Sunday, May 17, 2009

Fourteen

A couple of weeks ago, there was a big debate in one of my classes. It actually started as a result of reading the poem God Says Yes to Me by Kaylin Haugh, which I've mentioned in an earlier post. In the poem God tells the speaker that "you can do exactly what you want to do."

"Really?" one of my students jumped at the opportunity he saw there. "I'd never come to school." And the rest of the class period was spent with all the other students trying to convince him that he was wrong. He held his ground admirably. "Think about it," he said at one point. "What has school ever done for you? When have you ever needed something we've learned here?"

Oh, they tried to convince him of the things he would need to know in the future, but the best they could come up with was cooking or "more math". "I already know how to cook," he replied, "and anything else, I'll learn it then, if I need it."

Up to this point, I'd been silent, listening and allowing the students to work this out on their own, but now the change of class was minutes away, and I felt like I should nudge the conversation to some closure. "How awful it must be for you," I said to the student, " to come every day to a place where we ask you to do work that you don't think is valuable. I'm sorry you don't like school."

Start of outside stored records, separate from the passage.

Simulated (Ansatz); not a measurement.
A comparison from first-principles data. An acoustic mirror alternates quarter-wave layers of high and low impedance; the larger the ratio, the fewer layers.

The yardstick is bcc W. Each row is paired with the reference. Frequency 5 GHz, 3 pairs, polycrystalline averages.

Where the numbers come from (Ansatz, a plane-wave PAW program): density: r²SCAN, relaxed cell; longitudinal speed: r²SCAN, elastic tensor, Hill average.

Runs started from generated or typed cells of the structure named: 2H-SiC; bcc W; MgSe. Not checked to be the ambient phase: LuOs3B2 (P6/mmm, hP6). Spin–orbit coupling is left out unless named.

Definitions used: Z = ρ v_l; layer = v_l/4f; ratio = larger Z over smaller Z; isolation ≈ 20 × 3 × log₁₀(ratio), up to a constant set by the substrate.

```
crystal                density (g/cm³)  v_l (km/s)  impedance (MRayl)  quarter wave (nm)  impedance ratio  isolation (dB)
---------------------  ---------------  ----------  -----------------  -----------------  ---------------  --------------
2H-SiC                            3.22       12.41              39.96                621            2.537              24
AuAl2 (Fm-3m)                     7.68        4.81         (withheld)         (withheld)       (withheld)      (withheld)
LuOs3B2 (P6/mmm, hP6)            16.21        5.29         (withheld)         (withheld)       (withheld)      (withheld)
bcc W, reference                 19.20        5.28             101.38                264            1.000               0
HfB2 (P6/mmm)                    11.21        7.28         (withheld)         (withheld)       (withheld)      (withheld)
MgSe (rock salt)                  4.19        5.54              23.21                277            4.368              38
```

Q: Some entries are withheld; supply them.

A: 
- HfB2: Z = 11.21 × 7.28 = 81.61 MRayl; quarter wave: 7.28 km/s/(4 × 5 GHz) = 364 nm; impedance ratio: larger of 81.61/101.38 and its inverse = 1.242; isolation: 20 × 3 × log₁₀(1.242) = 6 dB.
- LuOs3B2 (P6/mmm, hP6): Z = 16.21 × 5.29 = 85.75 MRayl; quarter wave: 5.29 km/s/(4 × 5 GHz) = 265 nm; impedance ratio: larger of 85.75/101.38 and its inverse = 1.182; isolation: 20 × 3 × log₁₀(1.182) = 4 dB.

He frowned for a moment, and then he said, "Awww-- school's not that bad."

The groans of the other students started low and rose to a stunned crescendo as the class ended. They couldn't believe that the conflict was resolved just like that, and they were still talking about it on the way out the door, until the room was empty but for a single student and me. "Thank you for letting us have that debate," he said. "It was important."

Saturday, May 16, 2009

Thirteen

A little more than a year ago, I got a phone call from my brother-in-law. He, my sister, and their two children had recently moved to a new city, and they were shopping for a house. At the time my nephew was two and my niece was four months, but the family was planning in advance, and they wanted to be sure that they could count on schools where ever they bought their new home. They were looking at a specific property, and he sent me the link to the local elementary school.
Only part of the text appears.